The above snippet will not compile. It'll complain that input is dropped while still borrowed. If you walk through the code, you should come to the same conclusion. We're trying to store word in our words HashMap which outlives the data being referenced by word (i.e. input).

To prove to ourselves that the issue is with input scope's, we can "solve" this by moving words inside the loop:

fn main() {
loop {
let mut input = String::new();
let mut words: HashMap<&str, u32> = HashMap::new();
...
}
}

Now everything lives in the same scope, our loop, so everything works. But this "fix" doesn't satisfy our desired behaviour: we're now only counting words per input not across multiple inputs.

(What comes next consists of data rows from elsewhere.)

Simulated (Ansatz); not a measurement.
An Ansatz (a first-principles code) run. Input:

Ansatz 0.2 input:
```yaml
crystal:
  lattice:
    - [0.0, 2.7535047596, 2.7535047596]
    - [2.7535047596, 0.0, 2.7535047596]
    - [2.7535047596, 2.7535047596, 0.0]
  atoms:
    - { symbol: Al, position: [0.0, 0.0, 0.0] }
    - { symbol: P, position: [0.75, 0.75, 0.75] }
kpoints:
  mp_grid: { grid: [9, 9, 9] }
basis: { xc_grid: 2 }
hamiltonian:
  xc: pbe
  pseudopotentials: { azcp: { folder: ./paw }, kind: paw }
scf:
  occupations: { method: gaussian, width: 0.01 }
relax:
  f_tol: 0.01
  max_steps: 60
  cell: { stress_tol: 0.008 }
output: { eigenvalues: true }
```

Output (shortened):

The real fix is to store Strings inside of our words counter, not &str:

use std::collections::HashMap;

fn main() {
// Changed: HashMap<&str, u32> -> HashMap<String, u32>
let mut words: HashMap<String, u32> = HashMap::new();

loop {
let mut input = String::new();
std::io::stdin().read_line(&mut input).unwrap();

for word in input.split_whitespace() {
let count = match words.get(word) {
None => 0,
Some(count) => *count,
};
// Changed: word -> word.to_owned()
words.insert(word.to_owned(), count + 1);
}
println!("{:?}", words);
}
}

We changed two lines, highlighted by the two comments. Namely, instead of storing &str we store String, and to turn our word &str into a String we use the to_owned() method.

You'll probably find yourself using to_owned() frequently when dealing with strings. It's by far the simplest way to resolve any ownership and lifetime issues with string slices, but it's also, more often than not, semantically correct. In the above code, it's "right" that our words counter owns the Strings: the existence of the keys in our map should be tied to the map itself.

Performance / Allocations

A String represents allocated memory on the heap. When the owning variable falls out of scope, the memory is freed. A &str references all or part of the memory allocated by a String, or in the case of a string literals, it references a part our executable's data section. When we call to_owned() on a string slice (&str) a Stringis created by allocating memory on the heap.

This means that the above code allocates memory for each word that we type. A language with a garbage collector, such as Go, could implement the above more efficiently. But that efficiency would come with two significant costs: a garbage collector to track what data is and isn't being used, and a lack of transparency around memory allocation. Specifically, a slice in Go prevents the underlying memory from being garbage collected, which isn't always obvious and certainly isn't always efficient (you could pin gigabytes worth of data for a single small slice).

Rust is very flexible. We could write an implementation similar to Go's, but it would require considerably more code.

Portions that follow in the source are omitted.